I love this. Partly because I think, “I knew it!”, and partly because I feel like I need to admit, “Yes! It’s true! I DON’T clean my ears as well as I should!” I can’t wait to get into this book.

Music. I first heard this band in my city-friend’s apartment last spring. I didn’t know who it was and I didn’t figure it out till a few weeks ago when another friend said, “Hey, I think you’d like these guys.” I like their lyrics and I love their sound. Good writing meets good music. “When Your Back’s Against the Wall” is encouraging in a not-hoaky way – give it a try.


Chickens. There was a long while where I was not grateful for chickens. I hated doing them every day, I hated how they acted like they were starving when there was clearly food in the feeder, and I did not like that I had to clean out the henhouse. While not all of that has changed (I still do not rejoice in the early mornings…), I am so thankful that I get to eat farm-fresh eggs and sell them to friends and family. It’s actually been hard to get enough eggs recently – something I’ve never had to deal with before – and I’m considering expanding the flock next spring. There’s nothing more beautiful than an assortment of eggs.

Movies. Okay, this is not so much a recommendation as a plea: I haven’t seen a good movie IN FOREVER. Are there any out there? Please.

What Do You Want Your Story to Be?

I was addicted to stories. I devoured them, one after the other, bending and folding paperbacks with abandon, dog-earring corners, underlining words that were beautiful, words that were true. Young heroines like Emily of New Moon and Betsy from the Betsy-Tacy books taught me how to be spunky and creative. It wasn’t long before I was weaving plots for hours on a 1995 Gateway computer in my bedroom.

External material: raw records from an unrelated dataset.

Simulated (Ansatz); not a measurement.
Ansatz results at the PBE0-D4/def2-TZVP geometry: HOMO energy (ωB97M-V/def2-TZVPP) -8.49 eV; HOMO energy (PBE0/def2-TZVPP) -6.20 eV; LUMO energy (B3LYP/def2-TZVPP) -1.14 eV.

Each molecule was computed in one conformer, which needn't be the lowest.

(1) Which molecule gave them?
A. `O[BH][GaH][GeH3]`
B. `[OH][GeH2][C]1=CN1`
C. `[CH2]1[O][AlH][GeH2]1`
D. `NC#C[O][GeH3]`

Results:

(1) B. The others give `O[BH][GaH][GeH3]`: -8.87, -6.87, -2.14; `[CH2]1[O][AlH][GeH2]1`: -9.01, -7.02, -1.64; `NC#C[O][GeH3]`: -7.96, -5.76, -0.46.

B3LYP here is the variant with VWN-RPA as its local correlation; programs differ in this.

I remember wanting other kinds of stories, too. Sitting at the dinner table long after all the food was eaten, we’d beg my father to tell us stories about his childhood. (My mother’d always shake her head when we asked her, saying she didn’t have any stories. I still find this hard to believe.) Dad’s stories often involved fish, foolish things my dad had tried because he was “curious.” The time when he was three and took the goldfish out of the tank “to look at it” is a classic; I can still picture the poor thing gasping on the living room carpet, the victim of an over-active mind and not quite enough supervision.

My mother’s friend from college told us good stories, too. I remember most the one of her throwing cherry tomatoes over the railing and hitting guests. Oh, and the one with blood-engorged ticks (who could erase that memory?!). And the one when the dog ate rising bread dough and its stomach rose with it, waddling proof that dogs do not know what’s best for them.

I grew up on stories.

The voices brought people alive, my great-great-grandfather and his stern Maine-ness. My grandpa whom I’d known but only awhile, breathed again when we talked about his stories of growing up on a fox farm. As I listened and began to craft stories of my own, I realized that one day, I too would have stories to tell my children.


What do you want your story to be?

[He asks from the pulpit, and I think, I’ve been thinking about this all along.]

When you write your story, think about how it affects others.

When you write your story, make it one you want to tell.

This is the one sentence that rang through the sanctuary, hanging in the air, making the skin on my arms prickle with its truth.

Even though I’ve discovered the repercussions of writing a life before living it, here I was reminded that sometimes we need to shape the life we’re given. Yes, things happen beyond our control, and yes, sometimes we ache from those uncontrollables. But more often than not, we have choice.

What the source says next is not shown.